This has been a banner week for the Los Angeles Lakers coaching staff.
While he was busy feuding with President Trump, LaVar Ball found time to criticize Lakers head coach Luke Walton for “babying” Lonzo Ball. Lakers assistant Jesse Mermuys reportedly told Devin Booker to “stop [expletive] flopping” from the sidelines, prompting the Phoenix Suns phenom to approach the bench and later tell reporters, “If you’re not my coach, I don’t know you. Don’t saying anything to me.”
And now we have Lakers assistant Brian Shaw getting caught on a hot NBA TV microphone bashing former player D’Angelo Russell during a conversation with ex-Orlando Magic teammate Dennis Scott.
An astute Redditor caught the exchange on Tuesday, posting the link and timestamp to the video, which appeared on the NBA TV’s Facebook page as part of a regular series from the league’s morning shootarounds. The Facebook link stayed up for almost 24 hours before NBA TV finally took it down.
The internet never rests, though, and some sleuths made sure we could still hear the exchange. After Shaw and Scott got through speaking about issues concerning the Lakers while players got up shots, Scott put his microphone behind his back, seemingly signaling that the segment was over. Only the cameras kept rolling, and the mic never shut off, which meant we were treated to this back-and-forth:
Scott: “It looks like they work, though, huh?”
Shaw: “Yeah, they do. They do. You know, like last year, we had D’Angelo. He was just bulls***ing all the time and didn’t put it in.”
Bouncing balls jumbled the next few lines, and then Scott chimed in with, “Somebody didn’t do their homework,” before the camera finally cut back to the studio. So, yeah, you get a sense for how Shaw and the Lakers coaching staff felt about Russell last season, which is to say they weren’t huge fans.
We kind of understood that when the Lakers threw Russell into a salary-dumping trade of Timofey Mozgov to the Brooklyn Nets over the summer, making room for Ball as their starting point guard of the future. It became clearer still when Lakers president of basketball operations Magic Johnson essentially described Russell as someone who wasn’t all that well-liked by his teammates:
“D’Angelo is an excellent player. He has the talent to be an All-Star. We want to thank him for what he did for us. But what I needed was a leader. I needed somebody also that can make the other players better and also [somebody] that players want to play with.”

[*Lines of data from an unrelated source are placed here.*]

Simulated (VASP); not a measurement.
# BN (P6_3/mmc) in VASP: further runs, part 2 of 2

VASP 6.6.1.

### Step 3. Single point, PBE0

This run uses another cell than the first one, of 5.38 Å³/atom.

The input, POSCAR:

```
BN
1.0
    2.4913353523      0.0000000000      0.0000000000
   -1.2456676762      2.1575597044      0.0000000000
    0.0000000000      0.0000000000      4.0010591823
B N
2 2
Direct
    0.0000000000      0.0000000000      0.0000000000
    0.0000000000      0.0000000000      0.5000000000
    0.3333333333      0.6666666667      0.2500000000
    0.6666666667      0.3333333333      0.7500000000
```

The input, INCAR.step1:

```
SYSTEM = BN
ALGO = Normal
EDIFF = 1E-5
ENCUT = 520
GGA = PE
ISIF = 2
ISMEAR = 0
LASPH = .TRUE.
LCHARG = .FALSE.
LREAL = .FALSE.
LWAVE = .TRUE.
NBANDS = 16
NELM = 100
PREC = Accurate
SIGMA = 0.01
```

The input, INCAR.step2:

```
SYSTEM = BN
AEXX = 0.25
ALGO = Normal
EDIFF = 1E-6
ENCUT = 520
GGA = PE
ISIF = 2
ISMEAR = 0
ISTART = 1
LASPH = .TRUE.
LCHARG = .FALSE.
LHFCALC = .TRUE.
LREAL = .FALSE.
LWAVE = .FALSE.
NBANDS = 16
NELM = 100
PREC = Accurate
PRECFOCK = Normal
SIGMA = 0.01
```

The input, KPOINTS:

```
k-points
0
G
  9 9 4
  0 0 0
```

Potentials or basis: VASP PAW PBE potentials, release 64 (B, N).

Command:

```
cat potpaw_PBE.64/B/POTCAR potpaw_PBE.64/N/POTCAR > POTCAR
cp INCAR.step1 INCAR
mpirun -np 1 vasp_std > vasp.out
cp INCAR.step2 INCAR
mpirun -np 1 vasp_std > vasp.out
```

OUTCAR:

It may be true that the Lakers didn’t believe Russell was a leader and felt he was “bulls***ing” during practice, but let’s not pretend the organization put him in the best position to succeed from the start.
Almost as soon as Russell arrived in L.A. as a 19-year-old, ex-Lakers coach Byron Scott saw no value in playing his No. 2 overall pick, even in blowout losses, choosing instead to let a past-his-prime Kobe Bryant chuck 17 shots per game at 36 percent throughout his farewell season. Scott openly criticized Russell’s work ethic before and after the Lakers fired him in favor of Walton, and the franchise seemed to shun him after the Nick Young video incident. Which, again, occurred when Russell was a teenager.
We knew the questions about Russell’s maturity carried over despite the regime change to Walton, if only because Scott again told us so. “I don’t know if his work ethic has gotten any better,” Scott said this past May. “Some of the people I’ve talked to in the organization said that it hasn’t. I just wish him all the best. The maturity level will catch up to him sooner or later when he realizes it’s an honor and a privilege to be in the NBA and be in the position that he’s in. He has to take full advantage of it.”
A month later, he was traded. On multiple occasions, Russell has said that the Lakers’ treatment of him before and after the trade was something he had to overcome, which isn’t the best reflection of their stewardship of his career. The change of scenery did Russell good, as he averaged career highs for the Nets in points (20.9), assists (5.7) and rebounds (4.7) per game, true shooting percentage (53.9) and player efficiency rating (19.5) over the first few weeks of this season, before suffering an injury.
“No matter what you’ve been through or what’s going on ahead, a fresh start’s always good,” Russell said shortly before scoring 17 points in his return to L.A. earlier this month “It’s a new opportunity, and just to be in the league in general, no matter what team you’re on, you still want to be in the league. You see guys come and go every year. Just to be in the league is a pleasure.”
Maybe the Lakers could’ve tapped into that Russell, or maybe it took the trade to Brooklyn for him to find the necessary motivation. Either way, Russell failed the Lakers no more than they failed him, so maybe it’s time for the L.A. front office and coaching staff to stop bashing him publicly and privately.